Sunday, 25 March 2018

Kenneth Denton Shoesmith - Madonna of the Tall Ships

There is a charming story concerning the naming of the 1930s ocean liner the HMS Queen Mary. Constructed by the Cunard Line to run services across the Atlantic during the great age of ocean travel, it was first proposed that the ship be named the Queen Victoria. This was in keeping with the Line’s previous policy of having all of their fleet take female names ending in the suffix –ia. It was necessary, however, to seek royal permission for the use of Queen Victoria’s name, and so Cunard dutifully approached the reigning sovereign King George V with this formal request. According to the story they posed the request as permission to name the vessel after “England’s greatest queen” and King George – on a misunderstanding? - responded that his wife and consort, Queen Mary, “would be delighted” to have the ship named after her. Cunard Line was then bound to name the ship the Queen Mary, and thus it was.

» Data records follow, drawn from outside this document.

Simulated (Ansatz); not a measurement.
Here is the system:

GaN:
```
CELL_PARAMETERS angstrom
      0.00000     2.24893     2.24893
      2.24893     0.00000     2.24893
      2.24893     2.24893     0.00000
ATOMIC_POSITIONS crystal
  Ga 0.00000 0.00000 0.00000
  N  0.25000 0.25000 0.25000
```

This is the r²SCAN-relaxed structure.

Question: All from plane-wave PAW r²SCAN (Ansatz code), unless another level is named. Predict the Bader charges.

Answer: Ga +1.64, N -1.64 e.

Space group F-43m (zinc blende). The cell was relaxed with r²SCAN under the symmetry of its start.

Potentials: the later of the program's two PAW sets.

The story comes to mind because it is on the Queen Mary, now preserved and docked as a maritime museum, that we find the masterpieces of the very fine but much neglected English artist and illustrator Kenneth Denton Shoesmith. An appreciation of his work is today largely confined to the small band of connoisseurs of maritime art, but it is deserving of a much wider audience, and for the present purposes, in keeping with the preoccupations of these pages, it deserves to be appreciated for its many orientalist and religious themes. Mr Shoesmith was destined to go to sea from an early age. While still a teenager he enlisted to be trained as a merchant marine at the Conway College; he was a so-called 'Conway Cadet' who graduated from the college then located on the HMS Conway docked in Liverpool which served as a training institute for British merchant sailors. At the same time, however, he found a passion for painting and eventually this talent led him to become a full-time artist. Here is his early painting of the Conway:

As readers can see, it is very competent work for such a young man - he was entirely self-taught other than completing a brief correspondence course - but conventional, realistic and unremarkable in style. As he continued painting, though, and found employment producing poster illustrations for maritime companies, his style matured and he adopted the methods and manners of the so-called 'Symbolist' and Art Deco schools in vogue prior to the Second War. In this mature style he produced many truly worthy works, many featuring exotic lands, before he died at the age of forty-eight in 1939. His master work followed a commission by the Cunard Line to produce murals for the new Queen Mary. 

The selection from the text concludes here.